Dell has announced that it will use Opteron processors from AMD in its high-end, multiprocessor servers by the end of this year.

The news came as Dell announced disappointing earnings for its fiscal first quarter 2007. Until now, Dell has only used chips from AMD rival Intel in its hardware.

After cutting prices on its PCs in an attempt to regain market share from competitor HP, Dell yesterday reported net income of $762m (about £405m) for its fiscal Q1 2007, falling short of its $934m (£495m) profit for Q1 last year.

Dell said it drew profit from increased sales of servers, storage and overseas markets. Compared with this quarter last year, the company's sales outside the US grew by 12 percent, generating 44 percent of Dell's overall revenue.

Dell got into trouble this quarter because it tried to increase both growth and profitability at the same time, allowing its competitors to gain an advantage, company executives said in a conference call with investors.

"The competitive environment has been more intense than we had planned for or understood," said CEO Kevin Rollins. "The industry is going through significant change in the short term and certain consolidation in the long term."

To survive those changes, Dell will spend $100m (£53m) to improve customer service by hiring 2,000 sales and support workers and opening or expanding call centres in Oklahoma City, Nashville, Ottawa and Manila.

And the company will finally start selling servers powered by AMD processors. Dell had been the largest computer vendor to use only Intel chips in its computers, but the company softened that position in March when it acquired Alienware, a manufacturer of high-end gaming PCs running on both Intel and AMD chips.

Now Dell will bulk up its enterprise server line by offering customers a choice between Intel's new Woodcrest chip and AMD's Opteron by the end of 2006.
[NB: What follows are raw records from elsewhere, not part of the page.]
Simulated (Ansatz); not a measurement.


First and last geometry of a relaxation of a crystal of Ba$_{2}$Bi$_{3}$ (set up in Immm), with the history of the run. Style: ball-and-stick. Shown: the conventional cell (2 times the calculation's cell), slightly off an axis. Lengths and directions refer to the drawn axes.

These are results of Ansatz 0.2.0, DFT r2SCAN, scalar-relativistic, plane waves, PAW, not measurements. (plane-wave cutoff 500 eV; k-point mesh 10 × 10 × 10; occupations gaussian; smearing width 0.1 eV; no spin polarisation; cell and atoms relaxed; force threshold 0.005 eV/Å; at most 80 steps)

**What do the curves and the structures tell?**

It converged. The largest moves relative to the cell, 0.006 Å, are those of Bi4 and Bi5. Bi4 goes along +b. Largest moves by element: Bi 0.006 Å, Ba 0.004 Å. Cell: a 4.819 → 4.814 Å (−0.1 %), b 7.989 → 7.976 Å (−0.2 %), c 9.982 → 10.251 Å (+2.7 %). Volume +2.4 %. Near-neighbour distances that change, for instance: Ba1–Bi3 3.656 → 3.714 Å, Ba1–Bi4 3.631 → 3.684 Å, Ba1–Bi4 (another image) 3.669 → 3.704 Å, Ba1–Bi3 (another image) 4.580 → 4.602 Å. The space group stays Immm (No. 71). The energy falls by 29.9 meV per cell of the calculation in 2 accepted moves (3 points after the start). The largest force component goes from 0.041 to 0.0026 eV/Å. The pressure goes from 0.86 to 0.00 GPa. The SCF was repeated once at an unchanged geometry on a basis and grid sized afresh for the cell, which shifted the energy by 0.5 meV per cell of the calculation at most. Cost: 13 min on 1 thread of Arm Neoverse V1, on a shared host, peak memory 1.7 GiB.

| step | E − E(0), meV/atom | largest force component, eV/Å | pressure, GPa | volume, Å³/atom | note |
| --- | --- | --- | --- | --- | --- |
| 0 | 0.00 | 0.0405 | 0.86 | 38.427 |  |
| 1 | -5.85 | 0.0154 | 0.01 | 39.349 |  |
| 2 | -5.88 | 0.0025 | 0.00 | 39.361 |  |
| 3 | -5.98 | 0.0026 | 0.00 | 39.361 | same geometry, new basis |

"Dell is shaking it up with the AMD partnership. This is a strong strategic move for Dell, which has been constantly struggling to meet growth expectations," said Nicole D'Onofrio, industry analyst at Current Analysis.

The news could also tip the scales in the battle between AMD and Intel, since Dell's new AMD partnership with servers could open doors for future production of AMD-based Dell laptops and desktops, D'Onofrio said.